All aboard for Vladivostok: Kim follows in father's tracks

North Korean leader heads to Vladivostok to attend a summit with Vladimir Putin


Afp April 24, 2019
Kim's trip to the Tumen river border with Russia took only around nine hours, a fraction of the two-and-a-half day marathon he undertook in February to meet Donald Trump in Hanoi. PHOTO: REUTERS

SEOUL:

Waving and smiling, North Korean leader Kim Jong Un boarded one of his signature olive-green trains early Wednesday, following in his father's tracks to head for Vladivostok and a summit with Vladimir Putin.


Pictures released by Pyongyang's official Korean Central News Agency showed him inspecting an honour guard and shaking hands with black-suited officials before embarking on the journey, the skies still dark.
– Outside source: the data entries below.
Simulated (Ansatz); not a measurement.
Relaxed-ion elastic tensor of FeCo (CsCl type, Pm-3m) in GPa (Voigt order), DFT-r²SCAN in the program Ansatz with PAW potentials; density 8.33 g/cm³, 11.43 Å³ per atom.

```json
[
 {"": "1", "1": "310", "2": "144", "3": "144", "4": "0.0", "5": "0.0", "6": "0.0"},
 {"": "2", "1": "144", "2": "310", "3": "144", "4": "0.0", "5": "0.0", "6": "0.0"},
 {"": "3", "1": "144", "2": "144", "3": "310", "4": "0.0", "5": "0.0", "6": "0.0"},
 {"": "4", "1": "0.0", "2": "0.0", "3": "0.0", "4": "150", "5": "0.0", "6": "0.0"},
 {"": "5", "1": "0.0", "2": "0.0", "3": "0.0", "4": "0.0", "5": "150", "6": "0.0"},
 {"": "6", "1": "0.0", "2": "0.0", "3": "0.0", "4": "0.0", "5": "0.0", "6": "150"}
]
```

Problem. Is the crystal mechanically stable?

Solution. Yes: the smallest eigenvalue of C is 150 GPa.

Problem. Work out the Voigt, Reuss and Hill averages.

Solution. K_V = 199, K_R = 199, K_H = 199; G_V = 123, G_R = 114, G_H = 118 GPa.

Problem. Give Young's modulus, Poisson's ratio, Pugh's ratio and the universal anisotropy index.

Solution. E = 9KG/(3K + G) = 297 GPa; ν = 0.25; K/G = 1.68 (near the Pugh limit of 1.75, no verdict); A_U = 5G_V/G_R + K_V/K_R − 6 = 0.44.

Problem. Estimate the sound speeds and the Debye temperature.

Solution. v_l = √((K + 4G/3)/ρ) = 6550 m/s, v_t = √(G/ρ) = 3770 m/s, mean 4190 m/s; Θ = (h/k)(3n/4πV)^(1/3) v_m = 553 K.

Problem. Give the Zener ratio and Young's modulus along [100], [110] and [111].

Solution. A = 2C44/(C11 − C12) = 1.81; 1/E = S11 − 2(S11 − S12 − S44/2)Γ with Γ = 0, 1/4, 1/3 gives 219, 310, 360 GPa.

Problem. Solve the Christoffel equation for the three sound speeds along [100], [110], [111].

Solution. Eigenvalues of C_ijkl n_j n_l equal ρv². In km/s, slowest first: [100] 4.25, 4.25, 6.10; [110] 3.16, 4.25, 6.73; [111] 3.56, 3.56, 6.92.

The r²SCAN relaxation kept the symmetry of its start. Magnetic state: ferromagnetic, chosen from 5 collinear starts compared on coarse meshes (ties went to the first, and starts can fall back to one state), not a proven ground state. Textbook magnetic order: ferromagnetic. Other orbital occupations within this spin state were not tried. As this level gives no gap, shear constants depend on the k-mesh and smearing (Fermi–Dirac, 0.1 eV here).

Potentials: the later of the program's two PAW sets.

It was the fourth time Kim has chosen to travel by rail for a summit abroad.


But the trip from an undisclosed location in North Korea to the Tumen river border with Russia took only around nine hours, a fraction of the two-and-a-half day marathon he undertook in February to reach Hanoi, only for his nuclear summit with Donald Trump to collapse without agreement.


North Korean and Russian trains use different gauges, but the line from the northeastern North Korean port of Rajin to Khasan has tracks of both sizes to enable trains from either system to use it.


The North Korean leader's affinity for rail travel is a trait shared by his predecessors, his father Kim Jong Il and grandfather Kim Il Sung.


Kim Jong Il is said to have had a fear of flying and stuck to high-security trains for his foreign trips, using them for his seven visits to China and three to Russia over his 1994-2011 term -- including a 2002 summit with Putin in Vladivostok.


In 2001, he undertook a marathon 20,000-kilometre (12,400 mile) round trip to Moscow from Pyongyang.


The Kims reportedly have several almost identical special trains emblazoned with a yellow stripe, made by a factory in Pyongyang.


They are typically composed of two engines and 17 to 21 cars, travel at no more than 60 kilometres per hour, and are said to carry armoured vehicles and small helicopters for emergencies.


The carriages used by Kim Jong Il -- a Macintosh computer on his desk -- and his own father and predecessor, the North's founder Kim Il Sung, are now on display at the Kumsusan Memorial Palace in Pyongyang, where both late leaders' bodies lie in state.


Since March last year, Kim has made seven foreign trips, four to China for meetings with Chinese President Xi Jinping and one each to Singapore and Vietnam for summits with Trump. He also stepped over the military demarcation line into South Korean territory for a summit in the Demilitarized Zone with President Moon Jae-in.


He flew on three of the journeys, two to China and one to Singapore, showing no signs of an aversion to taking to the air -- and was even seen at the controls of an aircraft in video footage released by state media in 2014.


But as he made the 60-hour return train trip from Vietnam with no deal in hand, Kim hinted at physical fatigue from spending hours on the rails, according to one of his top diplomats.


The South's Newsis news agency reported that at a briefing in Pyongyang last month, vice foreign minister Choe Son Hui quoted him as asking: "Why would I do this train trip again?"